MIKE DAVIES: Stubbs and Blake.

ANNE WORCESTER: Wimbledon Champions pouring beer for the media at the Michelob happy hour. The players love that gift giving. Martina went up there, all the seeds went up. Martina and Lisa Raymond were invited up as well. The fans get the biggest kick out of it. It's really a fan-friendly thing for us. But the players love it. The talk on the town is that the Pilot Pen gives good gifts.

Q. Is that typical or have you taken it to a new extreme?

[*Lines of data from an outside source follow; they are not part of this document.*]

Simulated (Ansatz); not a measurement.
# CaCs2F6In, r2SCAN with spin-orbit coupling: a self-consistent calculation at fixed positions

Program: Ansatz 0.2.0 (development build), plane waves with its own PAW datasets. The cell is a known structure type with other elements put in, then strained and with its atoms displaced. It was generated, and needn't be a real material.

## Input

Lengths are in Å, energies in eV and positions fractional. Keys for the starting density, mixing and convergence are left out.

ANNE WORCESTER: They get there goody bags when they arrive and then they get a daily gift. They're 16, 17 years old. Think about your own kids, how much do they love gifts? Doesn't matter what it is. One day we had Brooks Bros. Everybody got this cool Brooks Bros shirt, practical for travel. One day was Lux, Bond and Green. Great necklaces that were stone necklaces. One day was Dooney and Burke day. One day we gave them tournament T-shirts. They come rushing up to the desk, "What's the gift today?" They could afford lots of those. It's somebody else doing the selecting. It's just part of the fun.

MIKE DAVIES: With this week here, our sort of credo here is that we've got to try and make this tournament as much a fun week and a good week to play tennis with the best conditions as we can. We got to go out of our way to do that so the players in the locker room say, "Hey, New Haven is great. I don't have to go and do boring cocktail parties with the president of X company and sit around there for an hour and listen to these old fogeys talk, all that. I get gifts. I get practice courts. I'm playing on the same conditions. Everybody treats you so well. Then I get in the car and drive to New York rather than getting on an airplane." We've got to keep that thing going because that's our best shot. The week before the US Open, we're not going to get to change the date on this even if we wanted to, I'm not sure we would. Depends on what we were offered. But this week before the US Open is all -- you can't pay these people. First of all, it's against the rules, but you can't pay them this kind of money. There's no way. So you do the little things. Doesn't matter what you are. Just like some of our investors. We got some of our investor that invest in the tournament. You know what, they got some bucks behind them. The first thing they do when they get here is they ask you, "Got a T-shirt, a hat?" They like to have those things.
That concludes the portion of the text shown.